President Trump’s Education Department can easily revoke mandates compelling colleges and universities to take due process rights away from students accused of sexual assault — but undoing practices institutionalized by the Obama administration and backed by feminist factions on campus will require greater effort.
Stuart Taylor Jr., a former non-resident fellow at the Brookings Institution, said incoming Education Secretary Betsy DeVos should repeal orders threatening to pull federal funds from universities that fail to adopt adjudication processes that increase the likelihood that male students accused of sexual misconduct will be found guilty.
“What they can and should do, very easily and very fast, is revoke all of the various orders that the Obama administration issued to colleges,” said Mr. Taylor, who co-wrote “The Campus Rape Frenzy” with K.C. Johnson. “These orders have been couched as guidance, and they don’t have the standing of regulations because they did not go through the necessary notice and comment rule-making process, so that means Trump and his people can make them disappear with the stroke of a pen.”
In response to what the Obama administration described as an epidemic of campus rape, the Education Department’s Office for Civil Rights in 2011 began issuing “Dear Colleague Letters” that invoked Title IX to force colleges to establish disciplinary procedures for resolving sexual assault allegations between students.
In one such letter, the Obama administration said colleges must “ensure that steps to accord any due process rights do not restrict or unnecessarily delay the protections by Title IX to the complainant.” As a result, campus tribunals rarely include due process protections such as the presumption of innocence, access to exculpatory evidence and the right to cross-examine one’s accuser.
Mr. Johnson, an American history professor at Brooklyn College, said the Obama administration brought into the mainstream a theory espoused by radical feminists that college campuses are hotbeds of sexual violence.
Feminists have long tried to prove that 20 percent to 25 percent of women will be sexually assaulted during their college years, he said, by using an overly broad definition of rape and reclassifying as victims women who do not believe their ambiguous encounters constituted assault.

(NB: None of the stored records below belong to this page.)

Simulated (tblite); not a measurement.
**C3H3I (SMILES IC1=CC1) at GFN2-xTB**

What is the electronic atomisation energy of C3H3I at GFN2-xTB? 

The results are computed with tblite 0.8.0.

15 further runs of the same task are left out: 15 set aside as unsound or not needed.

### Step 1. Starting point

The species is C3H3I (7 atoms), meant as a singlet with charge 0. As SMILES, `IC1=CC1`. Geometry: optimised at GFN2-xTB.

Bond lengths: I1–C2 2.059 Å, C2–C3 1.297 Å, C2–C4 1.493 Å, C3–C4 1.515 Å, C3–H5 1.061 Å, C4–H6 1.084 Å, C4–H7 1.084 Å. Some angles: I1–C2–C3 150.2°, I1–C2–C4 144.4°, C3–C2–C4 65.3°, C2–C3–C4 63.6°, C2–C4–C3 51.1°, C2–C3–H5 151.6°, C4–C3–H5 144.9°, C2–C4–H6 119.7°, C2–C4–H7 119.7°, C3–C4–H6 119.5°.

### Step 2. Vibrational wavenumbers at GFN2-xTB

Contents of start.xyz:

“For a lot of faculty, it’s obvious that these guys are guilty,” Mr. Johnson said. “This is vindication of their scholarship that sees America as racist, sexist, classist and all the rest.”
He pointed to two rape hoaxes that nearly bookended Mr. Obama’s presidency — the 2006 case in which three Duke University lacrosse players were falsely accused of rape and the 2015 Rolling Stone article that recounted the false story of a female student who claimed she was raped by members of a University of Virginia fraternity. Mr. Johnson said students have become more zealous about rolling back due process protections for the accused.
“The students at Duke were really in some ways the heroes of the case,” he said. “They held back; they didn’t rush to judgment. The difference now is that the administrations and the faculties are still the same, but the shift has been in the student bodies, where, in the last four or five years, what we’ve seen from students nationally in polls and anecdotally at the campus level is they’re just as enthusiastic in terms of beating back rights as the faculty and the administrators were.”
Case in point: In response to the Rolling Stone article, the student government at the University of Virginia lobbied for a state law to make all rape trials secret.
“They’re responding to a fake rape claim, and there was no willingness to recognize that their assumptions were wrong,” Mr. Johnson said. “So that’s a big, big shift.”
Another difficulty facing any potential reform is the proliferation of Title IX coordinators and other staff who were hired by universities to comply with the Obama administration orders.
“One of the things that Obama did was, some of the regulatory guidance that Obama pushed for required colleges to hire Title IX officers and to assign them to these sexual assault allegations,” Mr. Johnson said. “There’s just been this proliferation of hiring around the country.”
He said the administrators will continue to enforce the Obama administration’s interpretation of Title IX unless more proactive measures are taken.
Some courts have intervened to protect accused students who did not receive fair hearings. But Mr. Johnson said this is a weak first line of defense, because the most substantial precedent for challenging university disciplinary procedures has to do with academic misconduct, in which courts have generally taken a hands-off approach.
“Depending on the circuit, the legal precedent on these cases often is set in campus discipline matters that involve plagiarism or academic misconduct,” he said. “And for very good reason, courts are reluctant to second-guess a professor’s judgment that this student cheated on an exam or something like that.”
E. Everett Bartlett, president of Stop Abusive and Violent Environments, recommended Congress take up legislation drafted by his organization to ensure the due process rights of accused students are not infringed.
The Campus Equality, Fairness, and Transparency Act would, among other things, require universities to implement disciplinary procedures containing due process protections for the accused, define which acts constitute sexual assault or harassment, and take measures to curb alcohol and drug use on campus. It would also encourage schools to refer accusations of sexual assault to criminal justice authorities.
Ultimately, Mr. Taylor said undoing the damage done by the Obama administration will take a group effort.
“There’s a huge task to be done that the Trump administration can’t really do by itself,” he said. “And that task demands the efforts of Congress, state legislatures, governors, parents, trustees, those academics on campus who respect due process — unfortunately, not many do anymore. It’s a huge task that will take many years.”